Codebase for "Distance-Based Learning from Errors for Confidence Calibration."

Authors: Chen Xing, Sercan O. Arik, Zizhao Zhang, Tomas Pfister

Link: https://arxiv.org/abs/1912.01730

We propose distance-based learning from errors (DBLE) to improve confidence calibration of DNNs. DBLE bases its confidence estimation on distances in the representation space. We first adapt prototypical learning for training of a classification model for DBLE. It yields a representation space where the distance from a test sample to its ground-truth class center can calibrate the model performance. At inference, however, these distances are not available due to the lack of ground-truth labels. To circumvent this by approximately inferring the distance for every test sample, we propose to train a confidence model jointly with the classification model by merely learning from mis-classified training samples, which we show to be highly beneficial for effective learning. On multiple datasets and architectures, we demonstrate that DBLE outperforms alternative single-modal confidence calibration approaches.

Model architectures

DBLE is model agnostic and can be applied to classification task on any datasets. In this directory, we provide example implemetations for 3 widely-used neural network architectures:

  • MLP
  • VGG
  • ResNet

Detailed model architectures can be specified by modifying hyper-parameters of every model architecture. For example, in dble.py, we initialize ResNet-50 for CIFAR dataset as,

resnet_model = resnet.Model( wd=flags.weight_decay,
resnet_size=50, bottleneck=True, num_classes=flags.num_classes_train,
num_filters=16, kernel_size=3, conv_stride=1, first_pool_size=None,
first_pool_stride=None, block_sizes=[8, 8, 8], block_strides=[1, 2, 2],
data_format='channels_last')

If other model architectures except MLP, VGG or ResNet are required, the class implementation of the architectures should be put into './new_arch.py'. 'new_arch' can be replaced by the name of the new architecture.

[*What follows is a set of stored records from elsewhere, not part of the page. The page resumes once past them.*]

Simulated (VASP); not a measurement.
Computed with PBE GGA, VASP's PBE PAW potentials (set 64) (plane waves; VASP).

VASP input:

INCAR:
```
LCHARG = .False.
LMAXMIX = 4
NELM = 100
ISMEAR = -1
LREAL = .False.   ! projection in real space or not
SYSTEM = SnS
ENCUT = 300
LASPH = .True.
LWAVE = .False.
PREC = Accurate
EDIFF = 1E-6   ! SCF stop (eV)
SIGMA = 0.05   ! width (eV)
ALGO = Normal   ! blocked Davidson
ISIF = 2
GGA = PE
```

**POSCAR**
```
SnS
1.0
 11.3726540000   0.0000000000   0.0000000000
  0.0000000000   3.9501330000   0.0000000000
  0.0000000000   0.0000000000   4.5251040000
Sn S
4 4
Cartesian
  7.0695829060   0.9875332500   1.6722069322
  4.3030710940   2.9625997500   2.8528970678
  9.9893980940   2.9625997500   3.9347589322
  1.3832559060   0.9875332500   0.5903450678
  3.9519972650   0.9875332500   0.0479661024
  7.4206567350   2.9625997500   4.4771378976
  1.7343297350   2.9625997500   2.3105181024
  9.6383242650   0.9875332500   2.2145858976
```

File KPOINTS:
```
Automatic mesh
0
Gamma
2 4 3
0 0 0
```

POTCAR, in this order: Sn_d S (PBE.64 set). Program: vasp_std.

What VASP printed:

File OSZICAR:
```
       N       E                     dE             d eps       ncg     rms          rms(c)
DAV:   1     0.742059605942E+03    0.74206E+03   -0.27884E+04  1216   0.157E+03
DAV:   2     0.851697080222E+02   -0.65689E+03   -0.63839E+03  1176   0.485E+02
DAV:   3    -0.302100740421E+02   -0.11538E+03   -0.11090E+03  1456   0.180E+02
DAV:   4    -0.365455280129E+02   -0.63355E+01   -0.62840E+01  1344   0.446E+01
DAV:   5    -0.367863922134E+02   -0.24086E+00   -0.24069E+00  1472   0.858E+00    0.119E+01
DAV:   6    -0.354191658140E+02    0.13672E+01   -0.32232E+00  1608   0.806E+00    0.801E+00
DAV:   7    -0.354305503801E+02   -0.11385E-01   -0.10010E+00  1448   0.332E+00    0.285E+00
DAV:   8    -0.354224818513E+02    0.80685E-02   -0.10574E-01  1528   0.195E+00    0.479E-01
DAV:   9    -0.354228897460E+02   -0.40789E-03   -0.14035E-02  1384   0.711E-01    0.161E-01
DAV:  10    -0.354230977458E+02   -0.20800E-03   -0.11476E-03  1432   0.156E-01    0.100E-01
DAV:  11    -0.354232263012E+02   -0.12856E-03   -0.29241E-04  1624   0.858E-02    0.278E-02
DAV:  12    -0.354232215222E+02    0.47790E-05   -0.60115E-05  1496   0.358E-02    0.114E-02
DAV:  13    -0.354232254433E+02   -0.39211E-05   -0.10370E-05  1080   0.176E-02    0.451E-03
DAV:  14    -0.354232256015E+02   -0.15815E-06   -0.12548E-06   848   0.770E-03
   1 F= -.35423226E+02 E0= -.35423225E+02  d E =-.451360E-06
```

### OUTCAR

In class new_arch, two functions encoder(self, inputs, training) and confidence_model(self, mu, training) should be implemented.

encoder(self, inputs, training) takes the raw samples as input and output their representations. The encoder architecture should have the appropriate inductive bias for the input data type, e.g. ResNet for images.

confidence_model(self, mu, training) takes the sample representations as input and output their variances for confidence calibration. The confidence_model architecture can be a simple low capacity model, such as few MLP layers.

Data-sets

DBLE can be applied to classification tasks for confidence calibration on any datasets. In this directory, we demonstrate DBLE on 4 image classification data-sets,

  • MNIST
  • CIFAR-10
  • CIFAR-100
  • Tiny-ImageNet

The pre-processing of data-sets is in 'data_loader.py'. For example, the loading and pre-processing of CIFAR-10 is,

def _load_cifar10():
(x_train, y_train), (x_test, y_test) = cifar10.load_data() x_train =
x_train.astype('float32') x_test = x_test.astype('float32') fields = x_train,
np.squeeze(y_train) fields_test = x_test, np.squeeze(y_test)

return fields, fields_test ` ` def augment_cifar(batch_data, is_training=False):
image = batch_data if is_training: image =
tf.image.resize_image_with_crop_or_pad(batch_data, 32 + 8, 32 + 8) i =
image.get_shape().as_list()[0] image = tf.random_crop(image, [i, 32, 32, 3])
image = tf.image.random_flip_left_right(image) image =
tf.image.per_image_standardization(image)

return image

If other data-sets are required to test DBLE, 2 functions _load_new_data() and augment_new_data(batch_data, is_training=False) should be implemented. 'new_data' can be replaced by the name of the new data-set.

_load_new_data() reads the raw samples and labels of the training and the test set and returns two tuples of arrays, fields and fields_test. Each tuple contains the array of samples and the corresponding labels. The first dimensions of the two arrays should be equal.

augment_cifar(batch_data, is_training=False) takes the tensor of a batch of samples as input and output the processed batch of samples.

Hyper-parameters of DBLE and command examples

All hyper-parameters required for the training and evaluation of DBLE are listed in 'main_dble.py'. Here we list some main hyper-parameters that should be adjusted with respect to the data sets and model architectures used.

parser.add_argument('--model_name', type=str, default='vgg')
parser.add_argument('--dataset', type=str, default='cifar10')
parser.add_argument( '--num_cases_train', type=int, default=50000)
parser.add_argument( '--num_cases_test', type=int, default=10000)
parser.add_argument( '--num_samples_per_class', type=int, default=5000, help='')
parser.add_argument( '--num_classes_total', type=int, default=10, help='Number
of classes in total of the data set.' ) parser.add_argument(
'--num_classes_test', type=int, default=10, help='Number of classes in the test
phase. ') parser.add_argument( '--num_classes_train', type=int, default=10,
help='Number of classes in a protoypical episode.' ) parser.add_argument(
'--num_shots_train', type=int, default=10, help='Number of shots (supports) in a
prototypical episode.') parser.add_argument( '--train_batch_size', type=int,
default=100) parser.add_argument('--weight_decay', type=float, default=0.0005)

Here is the command example for the experiment that classifies CIFAR-10 with VGG-11.

python3 -m main_dble
--num_classes_train 10 --num_classes_test 10 --num_shots_train 10
--train_batch_size 100 --number_of_steps 80000 --num_tasks_per_batch 2
--num_classes_total 10 --num_samples_per_class 5000 --dataset cifar10
--model_name vgg --num_cases_train 50000 --num_cases_test 10000 --weight_decay
0.0005 --log_dir ./vgg11_cifar10/